New Languages Vs. Old For Parallel Programming
joabj writes "Getting the most from multicore processors is becoming an increasingly difficult task for programmers. DARPA has commissioned a number of new programming languages, notably X10 and Chapel, written especially for developing programs that can be run across multiple processors, though others see them as too much of a departure to ever gain widespread usage among coders."
Parallel is not going to go anywhere but is only really valid for certain types if applications. Larger items like operating systems or most system tasks need it. Whether it is worthwhile in lowly application land is a case by case decision; but will mostly depend on the skill of programmers involved and the budget for the particular application in question.
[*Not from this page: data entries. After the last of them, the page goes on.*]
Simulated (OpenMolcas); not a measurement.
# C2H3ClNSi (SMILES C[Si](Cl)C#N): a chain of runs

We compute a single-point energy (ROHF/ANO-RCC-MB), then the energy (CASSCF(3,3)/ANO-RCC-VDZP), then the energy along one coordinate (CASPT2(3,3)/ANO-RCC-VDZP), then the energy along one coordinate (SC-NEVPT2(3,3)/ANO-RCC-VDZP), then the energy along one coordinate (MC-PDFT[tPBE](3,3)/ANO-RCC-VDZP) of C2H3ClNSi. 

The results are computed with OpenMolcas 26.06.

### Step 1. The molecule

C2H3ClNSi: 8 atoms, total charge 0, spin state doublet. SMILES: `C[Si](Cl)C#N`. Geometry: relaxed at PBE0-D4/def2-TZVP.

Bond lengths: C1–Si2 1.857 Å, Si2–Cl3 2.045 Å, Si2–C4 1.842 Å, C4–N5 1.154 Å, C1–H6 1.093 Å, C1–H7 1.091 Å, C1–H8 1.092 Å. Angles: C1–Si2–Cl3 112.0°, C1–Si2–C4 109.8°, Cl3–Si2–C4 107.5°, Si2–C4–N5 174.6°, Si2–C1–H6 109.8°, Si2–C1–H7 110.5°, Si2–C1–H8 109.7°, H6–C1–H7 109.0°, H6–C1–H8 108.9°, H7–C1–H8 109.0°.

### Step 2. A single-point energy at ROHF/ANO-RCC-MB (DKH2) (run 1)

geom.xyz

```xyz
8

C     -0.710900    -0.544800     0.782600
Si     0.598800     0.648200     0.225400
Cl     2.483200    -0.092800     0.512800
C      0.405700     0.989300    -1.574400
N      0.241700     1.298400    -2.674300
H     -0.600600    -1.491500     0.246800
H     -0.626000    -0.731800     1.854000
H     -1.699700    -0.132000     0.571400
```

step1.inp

"Maybe this world is another planet's hell"
Aldous Huxley
A lot of problems are I/O driven -- I would like to see more database client libraries allow a full async approach that lets us not block the threads we are trying to do concurrent work on.
Erlang is an older established language designed for parallel processing.
Erlang was first developed in 1986, making it about a decade older than Java or Ruby. It is younger than Perl or C, and just a tad older than Python. It is a mature language with a large support community, especially in industrial applications. It is time tested and proven.
It is also Open source and offers many options for commercial support.
Before anyone at DARPA thinks that they can design a better language for concurrent parallel programming then I think they should be forced to spend 1 year learning Ada, and a second year working in Ada. If they survive they will most likely be cured of the thought that the Defense department can design good programming languages
The example in the article is atrocious.
Why would you want the withdrawal and balance check to run concurrently?
Bullshit.
Tell that to apache, and oracle, and basically anything that runs in a server room.
Threading i don't count as parallel processing for the desktop. I don't even hear of any games or applications built for parallel.
Uhhhhhhhhhhh? Yes, well done with that...
It's not creating threads that's hard - it's getting them to communicate with each other, without ever getting into a situation where thread a is waiting for thread b and thread b is waiting for thread a that's hard.
Check out Clojure. The only programming language around that really addresses the issue of programming in a multi-core environment. It's also quite a sweet language besides that.
Rehash time...
Parallelism typically falls into two buckets: Data parallel and functional parallel. The first challenge for the general programming public is identifying what is what. The second challenge is synchronizing parallelism in as bug free way as possible while retaining the performance advantage of the parallelism.
Doing fine-grained parallelism - what the functional crowd is promising, is something that will take a *long* time to become mainstream (Other interesting examples are things like LLVM and K, but they tend to focus more on data parallel). Functional is too abstract for most people to deal with (yes, I understand it is easy for *you*).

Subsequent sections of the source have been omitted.